In Romaine v. Chauncey ( 129 N.Y. 566) it was said by Judge FINCH, in speaking of alimony reserved in the judgment: "And when awarded, it is not so much in the nature of a payment of a debt in that of the performance of a duty. During the marriage the husband owes to the wife the duty of support and maintenance, although owing her no debt in the legal sense of the word; but under the modern statutes, he does not owe to her the duty of paying her debts contracted before the marriage or thereafter, if they are solely hers and not at all his. The divorce with its incidental allowance of alimony simply continues his duty beyond the decree and compels him to perform it, but does not change its nature. The divorce and consequent separation are wholly his own fault, and do not relieve him from the continued performance of the marital obligation of support. The form and measure of the duty are indeed changed, but its substance remains unchanged." It is true that these remarks were not necessary to the decision of that case. But they are the expressions of an accomplished, accurate judicial thinker, and we think they express the true rule regarding the force and effect of the judgment and what is preserved thereby. The doctrine of this case also finds support in Wetmore v. Wetmore ( 149 N.Y. 520), where Judge HAIGHT, in speaking for the court, said: "When she became the wife of the defendant William, he undertook to support and maintain her during life. That duty still devolves upon him, notwithstanding the decree of divorce. Being the guilty party, his duty is continued, and is measured and fixed by the decree." This case clearly recognizes that the duty is continuing, that it is the same duty assumed by the marital contract, and that such duty was measured and fixed by the decree. This is true, both the first and the last. The duty was measured when the decree was entered. It could not be otherwise, if it was fixed at all. But as the primary duty was subject to modification, so the obligation preserved, being the same, was subject to modification as the Legislature might permit, in like manner as would the primary obligation have been had the marital contract remained undissolved.

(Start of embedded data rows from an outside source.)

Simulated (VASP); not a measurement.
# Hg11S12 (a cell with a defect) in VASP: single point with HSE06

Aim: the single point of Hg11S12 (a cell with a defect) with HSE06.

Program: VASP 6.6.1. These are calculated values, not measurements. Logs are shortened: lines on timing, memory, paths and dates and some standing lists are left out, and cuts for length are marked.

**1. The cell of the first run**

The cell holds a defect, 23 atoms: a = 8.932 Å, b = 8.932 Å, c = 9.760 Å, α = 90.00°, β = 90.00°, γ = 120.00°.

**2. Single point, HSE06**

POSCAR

There is nothing in Chamberlain v. Chamberlain (63 Hun, 96) which opposes this view. That case, like the Kamp case, contained no provision for alimony; indeed, there was no prayer for alimony, or for an allowance for the support and maintenance of the children, in the complaint. The court applied the doctrine of the Kamp case, aided to such conclusion by an amendment of the statute to conform to the rule therein expressed. These cases, as we have seen, are distinguishable from the case now before us, and we think that the doctrine should be limited to the cases there considered and those falling within a like category. The amendment of the Code is in the nature of remedial legislation. We have already held that it is entitled to a liberal construction. ( Tonjes v. Tonjes, 14 App. Div. 542.) We are not able to see that the application of this rule interferes with any vested right secured to the defendant by the judgment, or that the application of the section of the Code to it enlarges in any wise the rights secured to the plaintiff by the decree.
The order appealed from should be affirmed, with ten dollars costs and disbursements.
All concurred, except GOODRICH, P.J., not sitting, and CULLEN, J., dissenting.
I feel constrained to dissent from the conclusion reached by my associate. I think that the amendment, in 1895, to section 1771 of the Code of Civil Procedure should not be construed as retrospective, and if so construed I should have grave doubts as to its constitutionality. The law is settled in this State that a divorce wholly terminates the marital obligations of the parties. Whatever doubt may have been cast on this principle by the opinion in Wait v. Wait ( 4 N.Y. 95), where it was intimated that the dissolution of the marriage was not absolute and that it might be considered in continuing force for certain purposes, has been wholly dispelled by the later decisions of the Court of Appeals. In Van Voorhis v. Brintnall ( 86 N.Y. 18) it was held that the prohibition against remarriage by the guilty party in a divorce suit was a mere penalty imposed on him for his fault, and, therefore, had no extra-territorial effect; that the marriage by such a defendant without this State was valid and would be respected within this State. In The Matter of Ensign ( 103 N.Y. 284) it was held that a divorced wife was not entitled to a distributive share of the personal estate of her husband, because by the divorce the relation between the parties was wholly abrogated. It was there said by Judge FINCH: "But then came provisions for a dissolution of the marriage contract. In such case the contract is ended and terminated by the decree of the court. The relation of husband and wife, both actual and legal, is utterly destroyed, and no future rights can thereafter spring out of or arise from it. Existing rights already vested are not thereby forfeited, and are taken away only by special enactment as a punishment for wrong. But future rights dependent upon the marital relation and born of it there can be none."
This, also, is the view of Mr. Bishop, in his work on Marriage and Divorce, though he maintains the doctrine that divorce litigation is exceptional and that an action for alimony may be maintained after a decree of divorce has been obtained. (§ 840, vol. 2.) At the same time, the learned author admits that, contrary to his own view, there is a tendency in some of the States to deem such an application too late, unless saved by statute or by a reservation in the decree. (§ 1076.) That the latter is the rule in this State was definitely determined by the cases of Kamp v. Kamp ( 59 N.Y. 212) and Erkenbrach v. Erkenbrach (96 id. 456) where it was held that the court was without power to make an award of alimony subsequent to the rendition of the judgment, and that an order of such a nature was absolutely void, as without jurisdiction.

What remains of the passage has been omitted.